I've decided that I'm going to give myself the 9th. It will be my day of each month to feel absolutely miserable and heartbroken and be okay with it. The 9th of August was by far the worst day of my life. It is the day that we had that horrible ultrasound that showed our baby was dead. Since we don't know what day he actually died, I'm letting that be the day be the day of his death because that is the day that the world came crashing down for me. He was actually born three days later-the most awful three days I've had to go through because I knew I was carrying my dead baby. He was born on the 12th. I've decided that I won't let that day be a bad one anymore. It will certainly be a day to remember, but I'm going to remember it as our day with Gabriel. It's the day that I got to hold my baby and love him for awhile before I had to really say goodbye. It's the only earthly day I had with him, outside my body, so I will cherish that I at least had that day.
So today was the 9th and it was rough. Today was 3 months, a quarter of a year. I can hardly believe it. I tried to have a normal day for my kids. I'm getting better about not letting them see me sad all of the time. I can't wait for nap time, when I can take a few minutes to let my pain out. I hate the days without nap time. Anyway, today in the car on the way to the dentist, Gabriel came up. I told the kids that it had been 3 months today, and Nick, who rarely says anything negative about Gabriel's death, and often mentions when we'll see him again so happily, said, " I wish that day had never happened. I wish he wasn't dead, Mom." Me too, buddy, me too.
So we went to the dentist and you'd think that'd be a safe place where you don't grieve over your baby but a memory hit me. Just 6 months ago at the kid's dentist appointment I remember having just found out that we were pregnant. It was those first few days when you're just so giddy with joy and your brain is just thinking baby, baby, baby, baby! I remember seeing a little baby there, with curly black hair, about 5 months old, and thinking that in a year from that appointment I'd have my own sweet boy about that same age. That was the moment I just knew that Gabriel was a boy...and I was so happy. It's crazy how much your life can change between dentist appointments, right?

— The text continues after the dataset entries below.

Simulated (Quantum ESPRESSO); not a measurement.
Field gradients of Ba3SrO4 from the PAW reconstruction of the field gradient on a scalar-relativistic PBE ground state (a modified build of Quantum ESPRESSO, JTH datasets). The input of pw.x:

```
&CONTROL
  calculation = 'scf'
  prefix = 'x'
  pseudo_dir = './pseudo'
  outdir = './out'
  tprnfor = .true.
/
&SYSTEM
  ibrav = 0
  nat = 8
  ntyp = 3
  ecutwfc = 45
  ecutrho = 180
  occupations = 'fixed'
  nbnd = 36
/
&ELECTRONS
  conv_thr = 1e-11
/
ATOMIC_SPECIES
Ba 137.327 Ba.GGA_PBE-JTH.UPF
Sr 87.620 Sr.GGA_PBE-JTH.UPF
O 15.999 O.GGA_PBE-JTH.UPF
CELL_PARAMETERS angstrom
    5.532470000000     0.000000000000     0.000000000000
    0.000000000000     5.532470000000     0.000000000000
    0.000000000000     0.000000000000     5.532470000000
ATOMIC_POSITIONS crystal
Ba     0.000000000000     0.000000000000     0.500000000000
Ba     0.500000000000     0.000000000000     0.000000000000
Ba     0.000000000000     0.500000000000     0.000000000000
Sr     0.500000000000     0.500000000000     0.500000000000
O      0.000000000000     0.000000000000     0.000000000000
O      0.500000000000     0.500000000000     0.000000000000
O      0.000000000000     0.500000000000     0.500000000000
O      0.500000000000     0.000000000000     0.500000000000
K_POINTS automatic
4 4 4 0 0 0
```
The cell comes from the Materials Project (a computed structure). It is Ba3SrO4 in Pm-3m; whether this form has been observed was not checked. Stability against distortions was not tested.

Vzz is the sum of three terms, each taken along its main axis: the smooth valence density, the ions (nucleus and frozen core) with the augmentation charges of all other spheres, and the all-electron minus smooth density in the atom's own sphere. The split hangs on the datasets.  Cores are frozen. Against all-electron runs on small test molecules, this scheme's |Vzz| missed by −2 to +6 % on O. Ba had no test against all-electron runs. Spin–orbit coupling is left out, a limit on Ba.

So after the dentist appointments, I was in a worse mood. We came home, did homework, cleaned up, I was making dinner, Skylar was practicing piano, the boys were fighting and screaming, Alexis (who is beginning to potty train) had an accident, and blah, blah, blah. I was just miserable in the moment and I just couldn't wait for the day to be over. I was trying to figure out what the heck I would be able to put on our thankful tree that night at the dinner table after having such a blue day. I decided I'd just be glad that the kiddos didn't have any cavities. There, I was thankful, even when I didn't want to be. But I guess the Lord loves me because when I walked to the kitchen sink and looked out the window, there was beautiful Mt. Timp all lit up in shades of pink. It was beautiful! When Mt. Timp looks like that, I know that the sunset is spectacular. So, I grabbed the camera, and ran outside to catch these amazing shots:And I was thankful for that amazing sunset. As I walked back inside, I heard Skylar playing one of my favorite hymns, O My Father, and I was thankful for the words that came to my mind that brought me comfort in that moment. Then I thought of all of the other things I was thankful for today. I was thankful that a friend was kind and sensitive enough to send me a personal e-mail before announcing she was pregnant on Facebook. I was thankful that a friend who was at my house took the time to talk to me about my disappointment and dread of Christmas coming without my baby coming too. I was thankful for another friend that texted me right as I was bawling my eyes out during my first chance of the day to do so (naptime!), just to let me know she was thinking of me. I actually had so many thankfuls today!
So I know that there will be many more 9ths of the month. I know that there will be many more days that it will all hit me again and the day will be awful. I know that I will never stop missing my baby and aching for the day when I'll see him again. But I also know that my Heavenly Father loves me and that even on those days, He'll find a way to show me.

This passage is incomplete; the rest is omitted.